It’s Friday evening and it just might be the 10th time you’re listening to Mariah Carey’s Without You from 26 (you have just done the math) years ago. Thinking there’s still work you might do. Staring in front of the computer. Thinking wtf. The song is coming to an end on Youtube, so in order to not let another song begin and ruin your trip, you rewind it. On again. It’s not on your laptop, it’s on tv, so you can stare at the tv, it’s bigger and louder, so you can still have your laptop and wait for a sign. Is this it?
As the chords touch you deeper and finer, you catch Mariah’s eyes and you connect with the feeling. A feeling of some kind of pain. Ideally, it’s a love story. This time, with you, it’s not even that. It’s a pain of longing, belonging. I miss being in love. Man, I do really miss love!
I have just written the title and am smiling, grinning as we speak. It feels good to put it out there in the air, regardless of who, how many, why and another w word reads this. Please observe the transition from the second person to the first. The heart had burst. Spontaneously. Sometimes we try to flower power stuff, but other times, something just comes through. The truth.

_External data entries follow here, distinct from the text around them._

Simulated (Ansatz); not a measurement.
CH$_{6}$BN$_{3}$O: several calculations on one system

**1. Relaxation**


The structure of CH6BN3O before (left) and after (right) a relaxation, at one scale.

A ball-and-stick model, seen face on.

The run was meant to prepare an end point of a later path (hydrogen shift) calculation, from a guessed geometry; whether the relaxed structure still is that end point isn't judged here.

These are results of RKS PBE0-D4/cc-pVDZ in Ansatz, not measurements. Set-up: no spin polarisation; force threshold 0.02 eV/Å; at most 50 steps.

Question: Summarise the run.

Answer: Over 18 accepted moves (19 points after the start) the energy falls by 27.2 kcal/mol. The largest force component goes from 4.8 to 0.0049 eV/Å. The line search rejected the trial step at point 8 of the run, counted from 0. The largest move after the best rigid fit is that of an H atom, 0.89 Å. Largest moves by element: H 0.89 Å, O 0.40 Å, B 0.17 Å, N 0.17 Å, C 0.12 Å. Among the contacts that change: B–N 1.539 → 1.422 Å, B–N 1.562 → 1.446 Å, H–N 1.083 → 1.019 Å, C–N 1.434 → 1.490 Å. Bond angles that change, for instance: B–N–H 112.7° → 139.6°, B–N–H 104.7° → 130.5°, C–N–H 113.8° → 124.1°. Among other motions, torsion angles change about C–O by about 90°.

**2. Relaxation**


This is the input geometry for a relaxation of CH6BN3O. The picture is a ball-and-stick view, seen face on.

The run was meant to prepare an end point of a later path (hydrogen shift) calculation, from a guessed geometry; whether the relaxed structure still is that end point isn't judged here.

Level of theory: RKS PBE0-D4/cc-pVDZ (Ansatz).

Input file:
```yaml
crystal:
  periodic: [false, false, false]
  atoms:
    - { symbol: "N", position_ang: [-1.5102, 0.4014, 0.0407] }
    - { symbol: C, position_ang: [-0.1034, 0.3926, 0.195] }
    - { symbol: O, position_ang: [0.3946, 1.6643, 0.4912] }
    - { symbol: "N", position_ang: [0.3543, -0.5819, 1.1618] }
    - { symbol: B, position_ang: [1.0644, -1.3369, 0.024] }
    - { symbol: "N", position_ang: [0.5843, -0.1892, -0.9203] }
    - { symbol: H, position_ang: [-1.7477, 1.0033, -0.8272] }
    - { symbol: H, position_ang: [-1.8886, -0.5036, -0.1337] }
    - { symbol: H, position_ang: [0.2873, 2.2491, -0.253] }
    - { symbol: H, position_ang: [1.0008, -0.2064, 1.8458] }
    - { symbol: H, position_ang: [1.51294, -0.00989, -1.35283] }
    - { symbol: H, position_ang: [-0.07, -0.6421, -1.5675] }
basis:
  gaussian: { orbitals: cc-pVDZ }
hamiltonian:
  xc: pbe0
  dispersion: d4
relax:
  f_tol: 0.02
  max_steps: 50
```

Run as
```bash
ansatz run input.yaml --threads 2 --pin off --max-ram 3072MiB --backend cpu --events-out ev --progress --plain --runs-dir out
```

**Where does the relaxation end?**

And you totally feel Mariah Carey’s interpretation of the song. It must be the 13th time since it’s been on repeat. They should invent a repeat button for geeks like us. Or super melancholic, anyway, people who on a cold Friday night should be partying or something, yet can’t or don’t want to escape this somewhat precious loop they’re in and start to actually enjoy it rather than escape it. A best friend once advised me, while I must have been dealing with some sort of heart ache because of some friendship, to just go deeper into it and fucking live it. Rather than escape it. Man, has that stuck with me or what?
He was the one to actually send me a thing on millennials from The New York Times or something this very week:
Technology has certainly played a role in popularizing the hermit trend. Writing for the New York Times in 2016, Molly Young suggests that services like Tinder, Netflix, Seamless, and Postmates have enabled today’s young people to abandon themselves to the comforts of convenience. “It’s like pouring your money into a savings account,” she writes of the choice to stay in over going out. “You’ll grow marginally; you’ll stay safe; your expectations will be met and never exceeded.” Heading out to a party or an art opening, Young writes, is more of a gamble. Maybe you’ll have an amazing night you’ll always remember, but more likely you’ll just stand around awkwardly and blow $60 on cocktails. Young’s theory suggests that Netflix and its ilk are facilitating our desire to stay in, rather than compelling us to do so.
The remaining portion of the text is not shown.